Agency Workers Regulation

The Government has at last published detailed guidance on the Agency Workers Regulations 2010 ("the Regulations") which are due to become law on 1st October 2011.

During the recession many employers have taken advantage of the greater flexibility and cheaper costs associated with agency workers on short term temporary contracts. However, after the Agency Workers Regulations become law in October. agency workers, or at least those who are going to be retained for longer than 12 weeks, might not seem such an attractive option.

HR professionals will already be aware that the Regulations will provide that those workers who have been retained for longer than 12 weeks will be entitled to the same working and employment conditions as a full time employee who has been undertaking the same role. This is obviously going to increase the cost of agency workers to employers. We have all been anticipating that the implementation of the Regulations will also throw up a lot of practical issues and questions. For instance, what HR systems will employers have to operate to ensure that they are aware of the approach of the 12 week period of a temporary worker (an employer might wish to terminate the agency worker before the 12 week period in order to avoid having to grant equal pay and conditions. Once these systems are in place are there any legal implications for those hiring the agents and/or the agencies if they rotate temporary workers on the eve of the 12 week period so as to avoid liability. The guidance issues by the government gives some answers.

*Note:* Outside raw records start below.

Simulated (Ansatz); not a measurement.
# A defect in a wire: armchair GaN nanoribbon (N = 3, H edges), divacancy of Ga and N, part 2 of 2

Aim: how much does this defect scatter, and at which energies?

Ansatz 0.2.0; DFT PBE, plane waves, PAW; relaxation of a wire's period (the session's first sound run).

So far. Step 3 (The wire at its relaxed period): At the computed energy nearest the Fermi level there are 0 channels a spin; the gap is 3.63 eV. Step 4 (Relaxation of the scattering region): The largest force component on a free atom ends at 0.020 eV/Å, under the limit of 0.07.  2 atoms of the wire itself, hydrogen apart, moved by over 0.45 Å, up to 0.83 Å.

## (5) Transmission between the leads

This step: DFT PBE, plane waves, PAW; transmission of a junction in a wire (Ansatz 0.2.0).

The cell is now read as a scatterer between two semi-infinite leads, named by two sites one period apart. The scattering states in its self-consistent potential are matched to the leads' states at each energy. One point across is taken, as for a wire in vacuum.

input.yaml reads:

It is now clear that an agency worker will have the right during an assignment to be informed by the hirer of any relevant vacant posts with the hirer so as to the give that agency worker the same opportunity as a comparable worker to find permanent employment with the hirer. This is comparable to the duty to advise potentially redundancy employees of any suitable vacancies.

There is also the question of who is going to be liable for any breach of the Regulations. Regulation 14 states that the agency will only be liable up to the extent that it is responsible for that breach. Subject to that, in most cases, liability is going to fall on the shoulders of the hirer. An agency worker may bring a claim for unfair dismissal if they are dismissed for the purposes of evading liability under the legislation so this will prevent the practice referred to above, of deliberately terminating and hiring a different agency worker on the even of the 12 week deadline.

It is also worth noting that in calculating the 12 week qualifying period, breaks between assignments or during an assignment will not break continuity if they are not for more than 6 weeks or for a number of specified reasons (sickness, injury, pregnancy, childbirth, maternity, adoption or paternity leave).

Clearly the Regulations are going to have considerable bite and correspondingly great financial impact on those that regularly use agency workers and also result in an increased bureaucratic burden. Many employers may wish to consider alternatives to using agency workers. They are not as attractive an option as they were previously.